BEGINNINGS OF THE REFORMATION.

ON the conclusion of peace, the two chief questions before Scotland were the king's marriage and the dawn of Lutheran and other new ideas in religion. As to the former question, which must have seemed the more pressing, James was now twenty-three, and, in the matter of amours, was even as other kings and other Stuarts. It was desirable that he should marry, and everything turned on his choice of a bride. Was he to wed a daughter of France, or Mary (commonly called The Bloody) his cousin, the child of Henry VIII.? To this question we shall return after sketching the dawn of the Reformation in Scotland.

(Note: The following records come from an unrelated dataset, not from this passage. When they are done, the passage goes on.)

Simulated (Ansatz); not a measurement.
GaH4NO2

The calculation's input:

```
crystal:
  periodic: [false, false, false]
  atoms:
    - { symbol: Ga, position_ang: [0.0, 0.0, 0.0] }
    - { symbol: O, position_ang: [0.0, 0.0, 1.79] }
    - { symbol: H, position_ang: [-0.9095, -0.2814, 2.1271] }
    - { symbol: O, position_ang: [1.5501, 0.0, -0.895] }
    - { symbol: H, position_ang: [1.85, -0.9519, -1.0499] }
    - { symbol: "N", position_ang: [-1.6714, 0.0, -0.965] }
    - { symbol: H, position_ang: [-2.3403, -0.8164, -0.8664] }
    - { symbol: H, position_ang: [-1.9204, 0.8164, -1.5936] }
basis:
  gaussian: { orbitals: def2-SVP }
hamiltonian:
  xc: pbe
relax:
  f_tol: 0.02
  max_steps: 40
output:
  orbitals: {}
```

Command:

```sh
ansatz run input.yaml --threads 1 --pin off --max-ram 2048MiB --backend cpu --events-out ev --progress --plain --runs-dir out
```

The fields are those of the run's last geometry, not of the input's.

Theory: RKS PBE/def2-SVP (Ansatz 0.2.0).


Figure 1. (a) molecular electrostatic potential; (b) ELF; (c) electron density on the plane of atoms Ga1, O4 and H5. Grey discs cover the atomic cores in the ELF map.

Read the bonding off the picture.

This is not a topic on which it is easy to be impartial. Protestant historians have seldom handled it with impartiality, and their suppressions, glosses, and want of historical balance naturally turn into opposition the judgment of a modern reader. In nothing has the character of the Lowland Scot, since 1560, differed from the character of his southern kinsmen of England so much as on the point of religion. The English Reformation began in the action of the Crown, and was carried through by the Crown, the new noblesse, the Bishops of Henry VIII., and the more wealthy and prosperous of the middle classes. What new doctrines were adopted came from Lutheranism, rather than from any other foreign source, but were chiefly the result of English compromise. A Church was developed which worshipped in the ancient fanes, under the ancient Order of Bishops, in the translated words of the ancient service-books, or in others not less beautiful. The assistance of the arts was not always rejected: common prayer was deemed more important than political and doctrinal harangues from the pulpit. Monasticism perished; purgatory, prayer to saints, pilgrimages, ceased to be recognised. There was a Revolution, but a Revolution which left many old things standing, and did not at once destroy all the pleasant popular holidays and practices which the ancient faith had consecrated to Christian use.
In Scotland the Reformation began, not in the Crown, and not immediately from personal and political causes, but from rational criticism, developed in the ranks of the gentry, the junior branches of the great families, the Augustinian and Dominican Orders, some of the secular clergy, and the wealthier burgesses. The king could not, as in England, direct and instigate the movement, for, had he done so, he must have broken with Rome and with France, on which he leaned for support against his loving uncle, Henry VIII. He saw Henry first quarrelling with Rome in the interests of his private love-affairs; then proclaiming the Royal supremacy over the Church; then executing the best and bravest of his subjects, More and Fisher (1535); then robbing the monasteries; then authorising (as a weapon against Rome) the translation of the Bible; destroying relics, and melting the golden reliquaries; burning men who read his translated Bible in their own sense; and, finally, roasting for one sort of heterodoxy, hanging for another, and keeping the executioner at work on his Ministers and his wives. The Protestant programme, as evolved and carried out by Henry VIII., was not a programme which James could have adopted. No Scottish king was ever allowed to bloat into such a monster of tyranny as Henry VIII. At the same time, and very naturally, Henry's conduct drove the governing clergy of Scotland into closer alliance with France. They had been the constant allies of France, they had helped to save, again and again, the national independence, now threatened by Henry and his tool, Angus.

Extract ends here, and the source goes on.